Unlearn and Relearn

In my first startup, at the beginning we were offering software you could run on your own premisses, paying us a licence. It took quite an effort to integrate, and despite admiration from experts  in our field, we didn’t have much commercial success. Major clients were interested but they were not buying.

Our learning was that we needed to simplify the integration — offer to our clients an easy way in and an easy way out. The Software as a Service model was gaining ground and we changed our product in that direction, offering a really easy-to-integrate script. That got us a few very small clients. Selling was hard — for every client we had to do A/B testing and prove that we could in fact generate value. Until one day when Jonathan, our sales intern, reported that he had a productive meeting with the largest imaginable French client. He was persuaded that they wanted to work with us. I didn’t believe him and I attributed his enthusiasm to his lack of experience. So instead of going there myself, I sent my CMO to the next meeting. They confirmed their interest, but this time they insisted on seeing me. They actually came to my office to tell me that they didn’t want our easy-to-integrate product, and that they were willing to give us a budget 25 times bigger than what our solution costed so that we can embed our technology deep in their websites and applications. They didn’t want easy-in/easy-out. They wanted to depend on us heavily, but make sure to take full advantage of the new possibilities our technology could deliver.

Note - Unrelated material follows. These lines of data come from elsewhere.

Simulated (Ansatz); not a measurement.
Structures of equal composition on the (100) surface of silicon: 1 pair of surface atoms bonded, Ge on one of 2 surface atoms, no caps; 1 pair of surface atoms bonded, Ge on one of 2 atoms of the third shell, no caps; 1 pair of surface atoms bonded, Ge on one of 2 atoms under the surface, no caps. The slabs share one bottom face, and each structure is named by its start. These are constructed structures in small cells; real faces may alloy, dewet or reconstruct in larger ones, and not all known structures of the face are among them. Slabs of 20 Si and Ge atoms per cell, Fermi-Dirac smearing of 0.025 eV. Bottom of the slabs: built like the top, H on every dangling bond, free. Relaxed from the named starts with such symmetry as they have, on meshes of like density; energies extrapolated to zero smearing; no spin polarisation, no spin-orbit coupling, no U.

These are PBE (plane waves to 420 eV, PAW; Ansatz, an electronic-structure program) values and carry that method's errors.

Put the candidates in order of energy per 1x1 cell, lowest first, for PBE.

It was an offer one couldn’t refuse. We changed our offer back again and started offering to others what this large client wanted. And it worked. Actually, we discovered, that in our domain — Travel — Software as a Service model was not very common, and that large companies did not have strong engineering teams but preferred to depend on external vendors who delivered all the internet selling machinery. That’s why they didn’t care about our SaaS ad-on, but cared about us as a software vendor who had more advanced technology and they wanted to depend on us rather than depend on legacy software vendors.

This learning was counter-intuitive and even paradoxical in a world that praised the SaaS model, but it is what took us where we wanted to get.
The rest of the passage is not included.